Dec. 6 (Bloomberg) -- The German government is close to selling its TLG Immobilien GmbH real estate unit to Lone Star Funds, three people with knowledge of the plan said. It would be the country’s biggest commercial-property transaction this year.
The German Finance Ministry, which is divesting real estate to reduce the budget deficit, may approve the sale as early as next week, said the people, who asked not to be identified because an agreement hasn’t been reached. TLG Immobilien, owner of shops, offices and land in cities including Berlin and Leipzig, will fetch about 1.2 billion euros ($1.6 billion), one of the people said.

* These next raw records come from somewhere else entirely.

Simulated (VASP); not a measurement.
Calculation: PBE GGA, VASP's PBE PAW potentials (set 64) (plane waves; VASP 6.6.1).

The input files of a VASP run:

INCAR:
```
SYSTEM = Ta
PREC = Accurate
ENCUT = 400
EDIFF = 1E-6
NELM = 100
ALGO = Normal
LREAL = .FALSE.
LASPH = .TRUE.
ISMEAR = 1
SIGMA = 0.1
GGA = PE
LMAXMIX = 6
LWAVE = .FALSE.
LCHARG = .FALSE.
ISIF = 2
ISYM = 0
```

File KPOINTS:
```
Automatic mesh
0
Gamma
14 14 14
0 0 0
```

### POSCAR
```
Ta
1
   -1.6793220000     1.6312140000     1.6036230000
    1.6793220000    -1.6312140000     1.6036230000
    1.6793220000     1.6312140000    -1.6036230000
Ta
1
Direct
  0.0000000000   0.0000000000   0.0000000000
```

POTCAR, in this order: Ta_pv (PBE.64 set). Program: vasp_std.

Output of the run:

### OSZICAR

The government is trying to take advantage of demand for German real estate as investors look for a safe place to put their money as economies contract in other countries that use the euro. Last month, it agreed to sell the residential arm of TLG Group, the real-estate management company that includes TLG Immobilien, to TAG Immobilien AG for 215 million euros.
Pavao Vlajcic, a spokesman for Dallas-based Lone Star, declined to comment when asked about a possible deal. The Finance Ministry and Barclays Plc, which is advising the government, also declined to comment.
Lone Star, a private-equity firm, agreed to buy property loans formerly held by the German arm of now defunct Lehman Brothers Holdings Inc. from the Bundesbank in April. Those loans had a nominal value of 1.4 billion euros, the German central bank said.
TLG Group replaced Treuhand Gesellschaft, the company that oversaw the sale and restructuring of thousands of companies after the collapse of communist East Germany. The government shelved a plan to sell TLG in 2008 because of the global financial crisis.
TLG Immobilien has about 200 employees and manages buildings ranging from a Porsche showroom in Dresden to a factory in Chemnitz.
The German government targets a deficit of 17.5 billion euros in 2013 compared with 25 billion euros this year.